Primus2\Falcraft: New Data Types (null, range)


This code has been deprecated and moved.  It is now part of it’s own package and project on github called phabstractic (a pure PHP library of abstract programming concepts).  There is more current information on the Null data type, Range data type, and phabstractic.

Many programming languages, including PHP, have a built in type (or two) for dealing with ’empty’ objects.  There usually is a distinction between a value (variable) that has been declared and not (in PHP this is the difference between a variable being defined, and unset() ).  On top of that though, there is usually a ‘null’ value, that being a variable that is storing ‘nothing’.  It’s not really appropriate to say ‘nothing’, as that’s not really how I picture it at least.  It’s basically a value that is not a value, it’s not a number, not a string, just null.

Note that this is not the same as false, though null may resolve as a false ‘truth-value’.  In programming, a variable that is solely false is a Boolean, where-as a null is just a blank-out.  This is very similar to how 0 and false are different values.  strpos() in PHP may return 0 for the beginning of a string, or false when the string doesn’t contain the key.  Both of these resolve to false ‘truth-values’, but they are definitely different values with different meanings.

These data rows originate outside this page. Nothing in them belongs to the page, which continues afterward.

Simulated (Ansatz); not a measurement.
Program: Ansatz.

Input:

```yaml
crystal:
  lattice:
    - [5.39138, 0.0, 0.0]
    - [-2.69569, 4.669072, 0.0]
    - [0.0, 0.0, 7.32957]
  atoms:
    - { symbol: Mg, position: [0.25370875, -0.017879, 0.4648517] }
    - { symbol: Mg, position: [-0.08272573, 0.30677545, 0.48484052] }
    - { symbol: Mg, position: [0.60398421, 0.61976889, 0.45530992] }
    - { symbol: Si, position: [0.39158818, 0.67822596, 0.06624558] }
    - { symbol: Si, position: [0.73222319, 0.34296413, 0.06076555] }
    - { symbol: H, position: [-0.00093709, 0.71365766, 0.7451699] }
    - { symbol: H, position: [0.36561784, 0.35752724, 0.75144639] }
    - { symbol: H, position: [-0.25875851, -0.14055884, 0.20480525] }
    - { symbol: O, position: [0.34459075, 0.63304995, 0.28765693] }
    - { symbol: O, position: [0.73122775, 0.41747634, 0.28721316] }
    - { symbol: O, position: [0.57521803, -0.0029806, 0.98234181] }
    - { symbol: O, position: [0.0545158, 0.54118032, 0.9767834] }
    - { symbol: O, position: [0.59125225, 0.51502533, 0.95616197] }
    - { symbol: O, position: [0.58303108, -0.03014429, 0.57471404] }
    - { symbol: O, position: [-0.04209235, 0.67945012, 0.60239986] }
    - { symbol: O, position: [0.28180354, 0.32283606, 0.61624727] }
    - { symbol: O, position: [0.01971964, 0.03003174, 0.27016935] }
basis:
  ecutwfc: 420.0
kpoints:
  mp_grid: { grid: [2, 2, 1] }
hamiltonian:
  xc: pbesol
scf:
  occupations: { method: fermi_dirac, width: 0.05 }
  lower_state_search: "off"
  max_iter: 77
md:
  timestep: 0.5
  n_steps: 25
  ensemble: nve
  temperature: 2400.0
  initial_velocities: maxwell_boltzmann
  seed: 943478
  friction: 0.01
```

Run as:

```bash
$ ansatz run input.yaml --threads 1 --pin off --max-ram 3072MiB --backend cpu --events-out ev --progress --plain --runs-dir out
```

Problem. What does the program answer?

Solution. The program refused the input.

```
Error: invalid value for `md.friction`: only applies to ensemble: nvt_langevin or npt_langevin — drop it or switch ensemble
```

Often a function returns null as an error, to show that the subroutine didn’t complete it’s task, or that the function could not compute a value.  This allows for return types to include Boolean, Integers, etc as part of their return type, so that 0 can be a legitimate return value.

But what happens when you want to differentiate between false0, and null?  Or in another context, what if you need a null value that is considered an object by the algorithm or language?

The solution is to define a custom class/object structure that you can identify as your ‘null object’.\

The Null Class

I have implemented a custom class/object structure that can resolve as true under object instanceof Null , as well as have member variables and functions also resolve to the built-in null data value.  It’s basic source follows (also on github):

As you can see, all of its associated data paraphernalia resolves to he built-in data ‘type’ null.  I didn’t identify a static class member because I thought the constant Null::NULL fulfilled that position satisfactorily.

This allows a function to return the built-in null as an appropriate value in its calculations as well as false or zero.  On top of that, for algorithms that must operate on an object, or expect an object (such as a loop using the instanceof operator) this object substitutes or short-circuits in a null value without much fanfare.

The Range Class

When you use an if statement you often times poll whether a given value is equal to, or lesser/greater than a given value.  When I published my PHP Restrictions Predicate object (Primus2/Falcraft) I was interested in being able to abstract away the nature of an if clause.  I thought, what if the idea of something coming out as true or false was encapsulated in an object as a ‘first class citizen’?  This was interesting to me, because I could then set up if-clauses that checked for certain parameters (filters as I called them in my post) and then use them as swappable and configurable components in an algorithm’s logic.

Think about it in terms of a sorting function.  A sorting function takes two items given to it by an internal sorting function and returns which one is first and which one is second.  You can plug a sorting function into a sorting algorithm and produce custom list-processing functionality purely based on that sorting function.  I transformed the notion of a ‘sorting function’ into an abstract one of a ‘filter’.  Plug any filter into anywhere that an algorithm may have a variable if-clause comparing pre-determine data types.  Heck, you could build a multi-data type predicate function that you could plug into a generic algorithm which would then allow you to add additional data-types without having to rewrite the algorithm.  If-clause polymorphism baby!

But I digress.  There was a particular set of if-clause functionality that I hoped to reproduce in a more succinct and less abstract sense, and that was inequalities.  In mathematics you get equality statements with less-than, greater-than, equal-to, greater-than-or-equal-to, etc.

What if you could define a range of values, say, the domain of a function perhaps, and then test if a value was in that range?  This could prove useful for pre-emptive debugging of function bounds.

Thus, I bring to you the Range class (also on github):

Yes, it does use the dreaded eval function, so be very cautious what kind of information you send it. However, I thought it was more elegant to use the built in comparison functions, and I think it’s pretty secure given that the only thing it references outside of itself is min and max.

It was either this or write all the comparison logic on top of comparison logic, which I thought was kind of ugly.

Now, you can test if a number is in a given range by simply calling $myRange->isInRange($number, array('maximum'=>true,))  [This example includes the maximum (less than and equal to maximum)]


It is useful to be able to differentiate in an object oriented sense if a value is null.  Sometimes you want to be able to return o, false, or null, but still need a way of indicating that there was an error.  A custom null class/object can fulfill that role for you.

Predicate objects are an interesting concept, which could have many uses in functional programming, in mathematical polymorphism, in input validation, etc.  Ranges are a specific version of a predicate object that tests if any given value is within the maximum and minimum range defined in the object.

photo credit: Old Trailer in HDR via photopin (license)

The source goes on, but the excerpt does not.